Which Books Focus on the Formulation of Differential Equations?

[avarmaavarma]

I have seen a few articles outlining the 'derivation' of certain differential equations - e.g. Heat flow equation, vibrating string wave equation etc.

Does this correctly fall under 'mathematical modeling of physical phenomenon?

Can anyone recommend a book that deals primarily with such derivations - I.e. The original formulation of the DE or the PDE - not so much the solutions of the equations.

Any mathematical publications ( magazines) that are relevant would also be appreciated.

Thanks

 

[SteamKing]

I have seen a few articles outlining the 'derivation' of certain differential equations - e.g. Heat flow equation, vibrating string wave equation etc.

Does this correctly fall under 'mathematical modeling of physical phenomenon?

Can anyone recommend a book that deals primarily with such derivations - I.e. The original formulation of the DE or the PDE - not so much the solutions of the equations.

Any mathematical publications ( magazines) that are relevant would also be appreciated.

Thanks

It depends on what you're looking for. Most texts discussing heat flow or vibration, for example, contain derivations of the basic equations governing such phenomena from first principles. If you are interested in a particular topic, you can usually find an article by doing a web search. If you are looking for a text which covers a variety of topics, most physics texts, at least the ones which are calculus-based, have the derivation of the basic equations.
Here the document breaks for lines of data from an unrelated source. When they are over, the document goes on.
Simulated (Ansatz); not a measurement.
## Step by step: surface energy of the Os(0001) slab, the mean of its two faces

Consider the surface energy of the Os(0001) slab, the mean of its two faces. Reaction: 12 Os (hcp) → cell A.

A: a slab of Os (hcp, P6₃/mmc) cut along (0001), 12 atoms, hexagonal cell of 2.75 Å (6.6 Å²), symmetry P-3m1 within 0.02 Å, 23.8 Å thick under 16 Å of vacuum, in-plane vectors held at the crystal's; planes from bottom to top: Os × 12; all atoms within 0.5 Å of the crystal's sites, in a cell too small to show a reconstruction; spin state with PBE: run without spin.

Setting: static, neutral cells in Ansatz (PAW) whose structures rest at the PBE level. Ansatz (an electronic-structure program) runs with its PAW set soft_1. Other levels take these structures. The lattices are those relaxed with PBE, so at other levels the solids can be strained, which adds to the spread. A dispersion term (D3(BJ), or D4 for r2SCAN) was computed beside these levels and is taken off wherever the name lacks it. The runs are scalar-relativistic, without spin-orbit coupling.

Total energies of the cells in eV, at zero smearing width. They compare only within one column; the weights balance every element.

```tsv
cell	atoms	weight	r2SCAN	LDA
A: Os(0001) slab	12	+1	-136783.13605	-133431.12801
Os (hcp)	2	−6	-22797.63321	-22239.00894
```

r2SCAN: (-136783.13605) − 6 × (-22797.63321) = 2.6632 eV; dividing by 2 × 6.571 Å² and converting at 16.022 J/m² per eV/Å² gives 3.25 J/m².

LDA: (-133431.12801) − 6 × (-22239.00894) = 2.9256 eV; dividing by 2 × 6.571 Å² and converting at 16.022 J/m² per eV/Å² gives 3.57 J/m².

You need to find an academic text, rather than one which is geared to a general reading audience and which contains minimal mathematics.

 

[avarmaavarma]

Thanks. I do have such academic texts - and am able to find bits and pieces here and there. However, the closest thing I got to what I was looking for was -'Mathematical modeling techniques' a dover text. Am still curious to see if other books deal with this topic singlepointedly...thanks

 

[bigfooted]

Partial differential equations by Walter Strauss treats the mathematics of PDE's and also derives the PDE's from basic principles (It takes him less then half a page each). The vibrating string, and heat conduction are derived in chapter 1. He then spends half of the book explaining how to solve these equations for different boundary conditions.
Most PDE's are derived in the introduction chapter of a book dealing only with that specific equation, e.g. the navier stokes equation in a book on fluid dynamics, or the Schrödinger equation in a quantum mechanics book. Like SteamKing said, it depends on what you're looking for.